What is green, red or blue, and shimmering? Coloured gemstones can be as alluring to women as candy to children. But there is more to know and consider when buying these rocks
By: Soumya Jain
Posted on: February 23, 2018
From the ancient Roman empire to the Mughal kingdom to the Art deco period, colored gemstones have been enchanting civilizations and their leaders endlessly. Treasure hunters, too, have had their eyes and heart set on legendary vessels (such as the Spanish San Miguel lost in 1715) holding emeralds and so much more. Flip through Joanna Hardy’s books ‘Emerald’ and ‘Ruby’ – commissioned by mining company Gemfields - to understand the pedestal these stones enjoyed in the coffers of kings, queens, governments and renowned people.
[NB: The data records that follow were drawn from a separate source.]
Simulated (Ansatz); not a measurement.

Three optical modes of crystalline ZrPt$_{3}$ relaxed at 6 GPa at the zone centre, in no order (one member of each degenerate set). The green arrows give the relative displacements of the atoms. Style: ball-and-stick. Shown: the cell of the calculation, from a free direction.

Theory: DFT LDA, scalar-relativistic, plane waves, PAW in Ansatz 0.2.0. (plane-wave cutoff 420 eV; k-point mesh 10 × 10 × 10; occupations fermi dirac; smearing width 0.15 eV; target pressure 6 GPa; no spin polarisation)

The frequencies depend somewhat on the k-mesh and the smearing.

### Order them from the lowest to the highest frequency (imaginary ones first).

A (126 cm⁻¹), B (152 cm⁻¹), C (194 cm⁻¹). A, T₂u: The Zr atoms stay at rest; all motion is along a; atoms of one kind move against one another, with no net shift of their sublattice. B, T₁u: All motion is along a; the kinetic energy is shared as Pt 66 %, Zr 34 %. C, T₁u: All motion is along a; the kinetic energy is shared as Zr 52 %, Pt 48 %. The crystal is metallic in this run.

A successful campaign, by their subtler cousin, diamond, changed the fancies of the next generation. In 1938, after Depression and at the brink of war, Harry Oppenheimer of De Beers, commissioned the New York ad agency N.W. Ayer to increase the popularity of diamonds in the United States. The price of diamonds was falling around the world. And so, N.W. Ayer worked on a hard-hitting campaign, hinged on the now popular tagline “Diamonds are forever”, to convince young people that diamonds were synonymous with romance, lasting love and great value.
Even though diamonds became more popular, the ultra rich and jewelry connoisseurs stayed true to their love for emeralds, rubies and sapphires. Stones passed down from generations to generations continue to be nurtured as the supply of newer ones becomes scanter, and of course, more expensive.
Emily Barber, Department Director, Bonhams Jewellery, London, says, ”Rubies, sapphires and emeralds are traditionally seen as the “big three” in the coloured gem world and prices at auction have rocketed in the past few years with global demand exceeding limited supply of the very best specimens. For example, Kashmir sapphires are today some of the rarest of all coloured gems and their distinctive velvety blue colour is the benchmark by which all sapphires are judged. The Kashmir sapphire mines were in production for a relatively short period of time, from the late 19th century and the mines were largely exhausted by the 1930s. Today, top-quality specimens come from a diminishing pool of antique collections.”
Much like the historical onslaught of diamonds, today, colored stones are turning a new page in their saga. Millennials are accepting them as new symbols of love, grace, power and style. Heena Shah, designer at Valani, a New York-based jewelry brand, says, “Women are moving ahead in the workforce, investing in a wardrobe that is both sophisticated and modern, and looking for jewelry pieces that are transitional. Ideally, they want a piece that can be worn from day to night, without the look of the 'mass market' or the usual diamond accessory. There are both sophistication and edge in rubies and emeralds that appeal to many generations of women. Both are gaining significant popularity with the modern luxury consumer, who is looking for jewelry piece that is as fiercely individualistic, feminine and confident as her style.” Significantly, she points out that emeralds were the gemstone of choice during the recently held Golden Globe awards.
Very interestingly, after analysing lots sold at auction, Bonhams is reporting meteoric prices now being achieved at auction versus a decade ago. These include a 970 percent price increase for sapphires; a 1,100 percent increase for rubies and a 1,900 percent price increase for emeralds.
Bonhams has also come out with a ‘Top 10 List of Hot Jewels’ after must research and deliberation, where rubies feature at number 2, sapphires at 4 and emeralds at 5.
With the rise of colored stones, jewelry is becoming more interesting in terms of design and style. Mrs. Shah says, “Every colored gemstone is unique; unlike diamonds with their GIA grading, there are no generalized classifications that exist in Emeralds, Rubies or Sapphires. That makes designing for each individual piece that much more exciting and technically more difficult.”
But even though there is no grading system, Bonhams recommends keeping some points in mind when purchasing colored gemstones. “Look at the transparency of the gem and the liveliness of the colour in daylight, in artificial light and when held away from a light source. The colour should not look flat or ‘die’ when the jewel is worn. The colour should also look even throughout the stone, the colour should not look ‘patchy’,” says Ms Barber.
While coloured gemstones are the force to reckon with at the moment, do you want to know what’s next? Along with the big three, auctions are proving that there is a greater appreciation for more unusual coloured gems. In 2015, Bonhams sold the 50 carat “Hope Spinel” a rose-coloured gemstone that achieved a world record price ($1.4 million) for a spinel at auction. Spinels continue to make high prices and are increasingly seen in the contemporary collections of luxury brands. Spinels are also featured at number 10 in Bonhams’ list.
Investing in jewelry has never been so flamboyant before.